Schleppen is also a valid German word, with pretty much the same meaning, but yes - when I lived in NYC, it was common to use the word (“Oh man, do I really have to schlep all the way up to 87th street just to get that book?”)
One quick story: Walking down the street in Berlin and hear a loud New Yorker (as if there are any other kinds) asking, “Anyone speak English?!” I went over, thinking she needed help finding her way to the subway or something. Instead, she is standing next to a quiet man (her husband) and then points to a huge sign on a business that says, “Schmuck”. Tell us what Schmuck means in German. I corrected her pronunciation, laughed (as I knew what they thought it meant) and told her it means “jewellery” in German. I can still hear her yelling, “I told you Maury, it didn’t mean that!”
Yup I know it, used it as a kid. I went to a Manchester school with a comparitively high Jewish intake, and my best friend is Jewish (no really, that’s true, despite the hideous way it sounds), and I learnt it from them.
Schwarze indeed can simply mean “black” (it’s related to the English word “swarthy”), but it’s not polite when used in such phrases as “the schwarze down the street”.
I’d type meshugenah if I had occasion to use the adjective, or meshuggener for the noun, but I’ve seen several variant spellings of both. It specifically connotes “crazy” more than “idiotic”, but the two concepts do overlap with great frequency.
Hmm. As an American, I can define over half the words on the wiki page, despite not knowing many Jewish people. However, I’ve never heard the word in the OP used to refer to people. Wiki says that it means " to drag or haul (an object); to make a tedious journey." I’ve only heard the first definition, as in “I can’t believe Jerry conned me into schlepping all this stuff to his dorm,” before now.
elfkin, that’s kinda odd, I often use it in the second sense, like, “I don’t want to schlep all the way over to a cafe with my computer and books, can’t we just study at school?”
Southern English living in Yorkshire. I knew schlep. I’d say quite a few words in the Wikipedia list are common in English English — like nosh, glitch and chutzpah. I was interested to see shemozzle, it was one of our family words (usually describing cat fights) that I’ve long suspected of being yiddish. My Nana worked as a Nanny for a couple of Jewish families in London so that may be where we got it from.
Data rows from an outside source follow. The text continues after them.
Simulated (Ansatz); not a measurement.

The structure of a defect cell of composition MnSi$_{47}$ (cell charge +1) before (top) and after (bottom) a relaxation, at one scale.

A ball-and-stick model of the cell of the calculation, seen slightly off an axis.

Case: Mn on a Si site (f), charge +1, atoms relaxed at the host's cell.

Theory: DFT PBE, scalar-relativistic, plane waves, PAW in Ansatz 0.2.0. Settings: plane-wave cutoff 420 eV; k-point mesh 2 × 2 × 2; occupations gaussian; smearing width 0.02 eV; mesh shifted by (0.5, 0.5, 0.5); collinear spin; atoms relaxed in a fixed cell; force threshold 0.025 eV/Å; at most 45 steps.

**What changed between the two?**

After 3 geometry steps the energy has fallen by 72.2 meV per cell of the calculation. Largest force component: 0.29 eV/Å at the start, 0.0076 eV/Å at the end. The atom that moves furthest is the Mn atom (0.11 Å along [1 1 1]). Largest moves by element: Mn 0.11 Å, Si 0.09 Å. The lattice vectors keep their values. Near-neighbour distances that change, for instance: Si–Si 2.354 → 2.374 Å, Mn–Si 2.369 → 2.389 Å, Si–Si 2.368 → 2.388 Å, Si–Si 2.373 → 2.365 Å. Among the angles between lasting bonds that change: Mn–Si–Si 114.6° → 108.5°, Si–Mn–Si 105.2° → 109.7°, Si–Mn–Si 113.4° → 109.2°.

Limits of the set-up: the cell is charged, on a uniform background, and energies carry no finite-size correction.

I know it and use it. It’s a great descriptor for an onerous carrying task. American non-Jewish in a slightly-more-Jewish-than-average area.
Schlep, kvetch, and zaftig are all words that need to make their way into the English lexicon in my mind. Schlep and zaftig have no good English equivalents.
I can think of only one person I know (and he’s not Jewish, though people have often taken him to be so) who uses it. He is a Cockney and the large numbers of Jewish immigrants from Eastern Europe who flocked to the poorer quarters of London a century ago caused Yiddish words to be more widely recognised there than anywhere else. But he’s old-fashioned in a number of linguistic ways. He still uses ‘tart’ in its obsolete sense of ‘jam tart - sweetheart’; woman generally rather than ‘low-class woman, specifically prostitute’, and he still calls an umbrella a ‘gamp’ which I’ve never heard anyone else do.
And, now that I’m thinking correctly, I suggest that anyone who has even the slightest curiosity about Yiddish–go buy a copy of Leo Rosten’s Joy of Yiddish. You’ll be glad you did.
Interestingly, the Poms use a word, schtum (alternatively shtum, meaning silent and I’ve heard pronounced as schtoom) which I believe is Yiddish. I’ve never heard it used in the US and, while not unknown in Australia, rarely used.
I’ve not been able to find a link, but there was a bit in The New Yorker about Orthodox Jewish residents of an area of London wanting to erect a wire boundary, a eruv chatzerot to enable them to carry items on the Sabbath. Reform Jews disparaged it as a “magic schlepping zone”.